Thursday, January 30, 2014

Given angle xOy, two points A, B and line segment DE. Construct ΔABC such that ∠ACB = ∠xOy and BC = DE


Given angle xOy, two points A, B and line segment DE. Construct ΔABC such that ACB = ∠xOy and BC = DE.

Solution:

Suppose that we have constructed triangle ΔABC. Vertices A and B are known, hence we only need to determine vertex C. According to the question, ∠ACB = ∠xOy and BC = DE. Therefore point C is the intersection of a circle of centre B, radius r1 = DE (let call it C1) and the arc C2 which consists of a group of points C ' such that AC'B equals angle xOy.



Since circle C1 is determined, the problem now revolves around constructing circle C2.

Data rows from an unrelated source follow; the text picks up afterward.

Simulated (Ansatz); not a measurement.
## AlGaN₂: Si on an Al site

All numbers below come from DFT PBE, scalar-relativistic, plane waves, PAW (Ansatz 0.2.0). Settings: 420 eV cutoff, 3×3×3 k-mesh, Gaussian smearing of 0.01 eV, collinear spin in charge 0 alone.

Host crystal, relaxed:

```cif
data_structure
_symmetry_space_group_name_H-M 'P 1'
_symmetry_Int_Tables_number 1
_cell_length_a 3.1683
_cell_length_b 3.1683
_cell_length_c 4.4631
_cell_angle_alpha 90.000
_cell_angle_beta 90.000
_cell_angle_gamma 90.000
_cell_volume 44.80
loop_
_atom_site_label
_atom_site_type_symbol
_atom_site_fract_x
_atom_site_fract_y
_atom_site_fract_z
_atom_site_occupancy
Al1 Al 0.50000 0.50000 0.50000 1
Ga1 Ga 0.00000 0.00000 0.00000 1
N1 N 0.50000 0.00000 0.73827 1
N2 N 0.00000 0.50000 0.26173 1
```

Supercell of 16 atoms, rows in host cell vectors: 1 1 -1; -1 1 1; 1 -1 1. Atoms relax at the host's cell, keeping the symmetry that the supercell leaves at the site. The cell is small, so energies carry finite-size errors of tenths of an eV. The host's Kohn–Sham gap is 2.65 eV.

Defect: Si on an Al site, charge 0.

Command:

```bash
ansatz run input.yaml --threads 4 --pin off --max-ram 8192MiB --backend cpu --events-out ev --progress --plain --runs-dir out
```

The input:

Let K be an arbitrary point on C2, so ∠AKB = ∠ACB = ∠xOy and ∠AKO + ∠KBAB + ∠KAB = 2π => ∠ΑΚΒ + ∠ΚΒΑ < 2π. Then we can construct C2 and triangle ABC as follows:

1) Take arbitrary point I on the straight line (d) passing through point B, so that IBA + xOy < 2π.
2) Construct angle JIB, such that it is equal to angle xOy and J ∈ AB
3) Construct a straight line passing through point A and parallel to JI, which is cutting line (d) at K. We will have AKB = xOy = JIB .
4) Construct the circumscribed circle C2 of triangle ΔAKB, this circle cuts circles C1 at point C. Triangle ABC is a triangle we need to construct !

Proof: From above it is easy to prove that AKB = ACB = xOy = JIB and BC = DE .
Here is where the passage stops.